Building an advantage from a disadvantage is no easy feat. It’s a work in progress for us, but we know that investing in community works. It is possible to change the trajectory of our food systems and ensure that future generations have more prosperous futures.
What This Work Needs to Thrive
Work like this does not fail because the community lacks commitment; it stalls because funding structures force organizations to operate from scarcity. When grants are small, short, and conditional, leaders spend more time managing survival than building systems. That is a choice funders make, and it can be made differently. Here are some recommendations for how funders might want to approach their support for organizations like Cultiva La Salud:
- Fund bigger up front. Cultiva La Salud did not stumble into a building purchase and a community kitchen vision. That came from years of trust-building, systems thinking, and relationships that are simply not fundable in $25,000 increments. We’ve only recently been able to purchase a building because we cobbled together funding for the down payment and because we’ve built a solid history with our bank, who gave us a loan for the building. With larger investments up-front we would have been further down the road of success. Significant up-front investment lets leaders plan, hire, and act with confidence. When organizations receive meaningful funding at the start, they can make decisions from a position of strength, not desperation.
- Trust the people doing the work. Trust-based philanthropy is not just a values statement. It is a practical strategy. When funders require exhaustive reporting on narrow deliverables, they are asking us to prove the legitimacy of our work, which the funder has already chosen to fund. That overhead is a tax on capacity. Flexible, general operating support allows leaders to respond to what the community needs in real time. Grantees like Cultiva La Salud are not managing a program, we are navigating a system, and systems do not move in straight lines. Reporting structures should reflect that reality. It has been a monumental relief and morale boost when we’ve been able to join Zoom meetings with funders and have a debrief instead of completing lengthy reports. More of that would be welcomed.

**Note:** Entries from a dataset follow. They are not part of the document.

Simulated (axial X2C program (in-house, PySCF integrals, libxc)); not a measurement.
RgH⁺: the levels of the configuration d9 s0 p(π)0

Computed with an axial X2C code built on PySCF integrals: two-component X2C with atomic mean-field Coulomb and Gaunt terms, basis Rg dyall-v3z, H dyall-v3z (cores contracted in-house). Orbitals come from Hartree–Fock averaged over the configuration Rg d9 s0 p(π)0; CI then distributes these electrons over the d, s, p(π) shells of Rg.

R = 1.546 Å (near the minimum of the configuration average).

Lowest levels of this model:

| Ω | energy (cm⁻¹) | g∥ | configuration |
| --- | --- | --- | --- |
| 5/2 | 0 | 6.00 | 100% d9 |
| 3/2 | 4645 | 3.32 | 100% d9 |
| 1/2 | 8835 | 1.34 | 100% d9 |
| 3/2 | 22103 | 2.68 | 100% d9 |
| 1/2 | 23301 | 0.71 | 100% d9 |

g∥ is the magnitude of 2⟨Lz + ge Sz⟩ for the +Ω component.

- Understand what infrastructure actually costs. The cost of the kitchen has exponentially increased only because of the change in federal administrations during kitchen development. The tariffs now in play have added millions to the project’s costs. Failing to create portfolios that allow these type of infrastructure investments in community only furthers the chasms of opportunity for disadvantaged communities and fledgling entrepreneurs. Cocina La Salud is not a nice-to-have thing. It is load-bearing infrastructure for an entire ecosystem of vendors, farmers, and food access pathways. Physical assets, commercial kitchen space, and community-owned facilities do not fit neatly into program budgets. Funders operating at a national level should recognize that capital investment in community-owned infrastructure is one of the highest-leverage uses of philanthropic dollars in low-income regions. The building Cultiva La Salud purchased near downtown Fresno is an anchor for wealth that will stay in the community for decades.
- Work to understand the communities you are supporting. My best experiences with funders have been with those who have done site visits to my community, and those who have sat with the community members we serve and listened to their stories. Small nonprofits like Cultiva La Salud benefit from funders who are thought partners and offer opportunities to connect with others doing similar work in similar places. When you understand the realities of our communities, you are in a better position to offer strategic technical assistance to advance our work on the ground. The Central Valley produces a significant share of the nation’s food supply. The people who grow, process, and sell that food live in some of the most economically distressed zip codes in California. This reality is the result of a system designed to extract value from a region while concentrating wealth elsewhere. We need to work in the reverse. National funders focused on food systems, economic mobility, or health equity should understand that the Central Valley requires investments that create economic mobility, build power and instill capacity for continued success. Our region is a test case for what structural change can look like when community-rooted organizations are properly resourced. The work of Cultiva La Salud is not a local story, it is a national model.